Argonne along with many companies and research organizations signs pledge to substantially increase energy efficiency of microelectronics over next two decades.

The critical infrastructure in the U.S. could not function without microelectronics. This includes finance, transportation, the electric grid, defense, healthcare and more. Most Americans depend on microelectronics every day, in particular, the microchips in computers, cars and smart phones.

Yet there is a looming problem. Microelectronic use is growing so rapidly — doubling every three years — that it is projected to consume nearly 25% of planetary energy use within the decade. Future energy use by microelectronics must be reduced substantially.

Argonne enthusiastically supports the semiconductor industry EES2 roadmap. 

Paul Kearns, laboratory director, Argonne National Laboratory

To address this need, the U.S. Department of Energy (DOE) has launched the microelectronics' Energy Efficiency Scaling for 2 Decades (EES2) initiative. As part of the initiative, 21 companies and organizations have pledged to increase the energy efficiency of microelectronics by a thousandfold over the next two decades. Last week, nine more companies pledged to join the initiative at the first working group meeting.

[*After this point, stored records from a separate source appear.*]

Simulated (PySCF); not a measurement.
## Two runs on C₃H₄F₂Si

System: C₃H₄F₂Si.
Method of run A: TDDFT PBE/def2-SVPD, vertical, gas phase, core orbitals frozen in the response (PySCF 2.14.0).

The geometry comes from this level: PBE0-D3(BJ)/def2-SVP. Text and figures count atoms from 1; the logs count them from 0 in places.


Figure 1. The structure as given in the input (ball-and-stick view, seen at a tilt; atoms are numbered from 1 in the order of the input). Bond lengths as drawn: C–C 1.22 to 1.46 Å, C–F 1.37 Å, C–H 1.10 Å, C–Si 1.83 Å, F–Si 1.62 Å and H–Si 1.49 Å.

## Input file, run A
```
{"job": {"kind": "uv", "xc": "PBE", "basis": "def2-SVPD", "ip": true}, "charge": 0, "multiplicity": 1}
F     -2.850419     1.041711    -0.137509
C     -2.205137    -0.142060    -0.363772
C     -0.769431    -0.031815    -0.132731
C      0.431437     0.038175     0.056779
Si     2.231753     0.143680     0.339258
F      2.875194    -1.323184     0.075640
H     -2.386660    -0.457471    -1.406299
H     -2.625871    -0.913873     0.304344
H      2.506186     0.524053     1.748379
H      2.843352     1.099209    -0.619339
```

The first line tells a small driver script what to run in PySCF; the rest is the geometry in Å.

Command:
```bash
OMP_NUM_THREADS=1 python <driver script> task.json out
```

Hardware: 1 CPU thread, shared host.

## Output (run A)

Their goal is to create a technology leadership path for the U.S. that will provide economic and environmental benefits as well as avoiding unsustainable life-cycle energy use. Those benefits include increasing the competitiveness of U.S. semiconductor manufacturers, who produce microelectronics, and reducing the environmental impact of microelectronics use.

Inaugural signing partners include DOE's Argonne National Laboratory and five other national laboratories. Companies signing include Intel, Microsoft, Micron, Synopsys and many others.

As part of the pledge, this private-public alliance will be developing a roadmap for doubling the energy efficiency of microelectronics every two years for 10 generations.

"Argonne enthusiastically supports the semiconductor industry EES2 roadmap," said Argonne Laboratory Director Paul Kearns. ​"To help meet its goals, we will apply our strong foundational science expertise, dynamic academic and industry partnerships and state-of-the-art user facilities and tools. With these contributions, we can drive the innovations that will power the next generation of energy-efficient microelectronics."

Microelectronics research at Argonne is focusing on two elements. First is to discover innovative structures and materials to enable energy-efficient computing while reducing use of materials that could cause serious supply chain disruptions. Second is to create new approaches to reducing the impact of microelectronics manufacturing on the environment.

Critical to this research is use of DOE Office of Science user facilities for materials characterization, fabrication and modeling at Argonne: the Advanced Photon Source, Center for Nanoscale Materials and Argonne Leadership Computing Facility. Also important is use of Argonne's Materials Engineering Research Facility for scaling up new technology. Research will also call upon Argonne resources for artificial intelligence and autonomous discovery. The latter involves automating both the laboratory and tasks traditionally performed by the scientist to accelerate the pace of discovery.

"We will also be leveraging our history of strong interactions with our Midwest university partners, who provide a talented workforce to the microelectronics industry," said Amanda Petford-Long, director of Argonne's Materials Science division and lead for Argonne's Microelectronics Initiative. ​"And we will be working with industry to ensure that our discovery science can be developed and deployed in a timely manner."

Support for the EES2 initiative is provided by the DOE Advanced Materials and Manufacturing Technologies Office.